The question asks to classify operad structures on the symmetric sequence $$P$$.

• In the interest of this question not being a moving target, I've accepted James Griffin's answer below -- I could equally have accepted Neil Strickland's answer, which arguably provides more insight; I opted for the first-to-answer criterion. Of course, it would be interesting to know if some weakening of my original proposed classification does indeed hold -- in particular, as suggested by Peter Lefanu Lumsdaine below, it seems natural to ask if the $\circ^f$ operad structures are at least dense among all operad structures on the symmetric sequence $P$. – Tim Campion Jun 26 '18 at 21:00
• It's also probably worth mentioning that the algebras for the operad $(P,\circ)$ are precisely the convex spaces. – Tim Campion Jul 6 '20 at 21:48

Abusing notation, write m for the uniform distribution on each finite set and define p o p' = m for any p, p' not equal to the identity.

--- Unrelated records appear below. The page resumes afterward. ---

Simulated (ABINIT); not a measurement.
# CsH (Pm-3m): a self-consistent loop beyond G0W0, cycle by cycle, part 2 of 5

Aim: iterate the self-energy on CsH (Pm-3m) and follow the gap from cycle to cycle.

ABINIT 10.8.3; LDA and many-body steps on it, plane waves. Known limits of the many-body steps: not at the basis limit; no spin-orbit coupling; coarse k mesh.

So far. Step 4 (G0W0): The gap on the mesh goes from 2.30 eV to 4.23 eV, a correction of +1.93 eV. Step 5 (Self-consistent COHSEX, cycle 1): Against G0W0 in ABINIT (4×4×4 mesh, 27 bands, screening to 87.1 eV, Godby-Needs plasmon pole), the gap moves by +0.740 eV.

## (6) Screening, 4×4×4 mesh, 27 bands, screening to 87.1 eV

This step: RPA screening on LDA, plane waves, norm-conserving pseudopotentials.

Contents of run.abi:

This is possibly a limit of operads of the formula you give where you choose homeomorphisms which tend (pointwise) to a constant function f(x) = c. But I think qualifies as an operad structure not in your suggested classification.

• May I suggest modifying your potential classification by asking that the symmetric sub-sequence consisting of the simplex boundaries is an operad ideal. There is probably a nicer way of stating the above, but a face of a simplex has a zero in it, and you probably want that zero to act trivially in some sense. – James Griffin Jun 25 '18 at 8:30
• Having an additional boundary condition is an interesting suggestion. I was worried for a minute that $P_0 = \emptyset$ might mess things up, but it is in fact the case that $(P,\circ^f)$ has the property that the boundaries form an operad ideal -- in fact, for any $k$, the codimension-$k$ corners form an operad ideal. Interestingly, Neil Strickland's example also has this property, so it's not a strong enough condition to cut down to just the $\circ^f$ operad structures. – Tim Campion Jun 25 '18 at 11:25

Put $Q_n=\{(x\in [0,1]^n:\text{max}(x_1,\dotsc,x_n)=1\}$. Then there is an isomorphism $Q\to P$ of symmetric sequences given by $x\mapsto x/\sum_ix_i$. Define $$p \circ (p_1,\dots,p_n) = (\min(p^1,p_1^1), \min(p^1,p_1^2),\dots, \min(p^1 ,p_1^{n_1}),\min(p_2,p_2^1), \dots,\min(p^n,p_n^1), \dots,\min(p^n,p_n^{n_n})).$$ This gives an operad structure on $Q$. Let $C$ be the commutative operad, so that $C_n$ is a singleton for all $n$. There is an operad morphism $C\to Q$ sending the unique point of $C_n$ to $(1,\dotsc,1)$, but there is no operad morphism $C\to (P,\circ^f)$, so $Q\not\simeq(P,\circ^f)$ as operads.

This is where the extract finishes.